Opt, I agree swing trading is a good niche for retail traders who are serious about making money.
I think the key is that to be successful a trader needs to find a niche that fits in with his place in the market.
Guys who trade at a retail brokerage and are not exchange members are making trading 100X harder than it should, even impossible, when they try to compete with those who have a vastly lower cost structure and better execution. It is like opening a discount store right next to wal-mart.
The result can be like betting a bunch of numbers in roulette: You can have a good winning run collecting a few ticks but still not have an advantage, and that can be tough to see for some time.
Swing trading/overnightholds/day holds are good niches for retail short term traders.
Grinding out a small daily profit is for those on the "house" side of the game and is extremely difficult to maintain for those on our side of the table.
The approach I use for stock index trading is a hybrid of day and swing trading: Day trading grounded in longer term (swing) systems and Day hold/overnight hold systems. I combine my researched systems/strategies with an intra-day tape reading style of trading, often looking to buy little flutters of fear/stop runs or sell after flutters of greed short squeezes. Anticipating these flutters seems to be one of the things that can work for retail day traders who have learned tape reading. However I consider it "making the market cover transaction costs" as you often end up with an immediate few tick or even point or so profit. However it is an arrow in the quiver and not a full or effective strategy on its own.
Some periods i lean heavier on one approach than the other. To keep things grounded i monitor the ratio of profit to commissions and other stats like % win, expectation, average profit to loss, holding period on winners vs. losers. All these things keep the trader grounded and focused on what is working vs. what is not working, so you can move away from the bad and towards the good.

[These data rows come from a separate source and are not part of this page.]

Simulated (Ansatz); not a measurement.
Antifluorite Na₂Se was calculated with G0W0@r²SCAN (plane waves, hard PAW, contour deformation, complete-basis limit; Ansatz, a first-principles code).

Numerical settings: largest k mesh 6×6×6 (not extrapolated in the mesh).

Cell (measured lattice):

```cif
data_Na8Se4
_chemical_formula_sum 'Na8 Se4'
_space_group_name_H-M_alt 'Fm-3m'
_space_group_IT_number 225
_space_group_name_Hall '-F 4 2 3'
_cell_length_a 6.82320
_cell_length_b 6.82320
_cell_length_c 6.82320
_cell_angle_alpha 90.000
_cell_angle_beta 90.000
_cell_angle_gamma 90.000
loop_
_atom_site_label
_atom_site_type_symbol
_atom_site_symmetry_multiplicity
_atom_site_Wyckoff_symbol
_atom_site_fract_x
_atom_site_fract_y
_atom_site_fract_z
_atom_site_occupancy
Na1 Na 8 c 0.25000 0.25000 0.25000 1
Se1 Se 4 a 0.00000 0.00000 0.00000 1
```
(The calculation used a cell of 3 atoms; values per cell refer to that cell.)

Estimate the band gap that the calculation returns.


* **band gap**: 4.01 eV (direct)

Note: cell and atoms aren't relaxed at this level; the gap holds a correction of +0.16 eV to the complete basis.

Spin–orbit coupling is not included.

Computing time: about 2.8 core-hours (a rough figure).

If commissions start to eat up profit too much or I shift back towards swing trading. If my intra-day decisions are having a "high profit margin" i try to keep pounding it for a while using a bit more leverage than I use on overnight holds.
I helps to be relatively conservative in my opinion. for me high leverage is 3 to 1 which I use only for intra day trades, and 1.5 to one for swing trades. Using relatively modest leverage to me is a key to not being a weak hand which creates the well known day trader phenomenon of "moving from losing trade to losing trade", ha.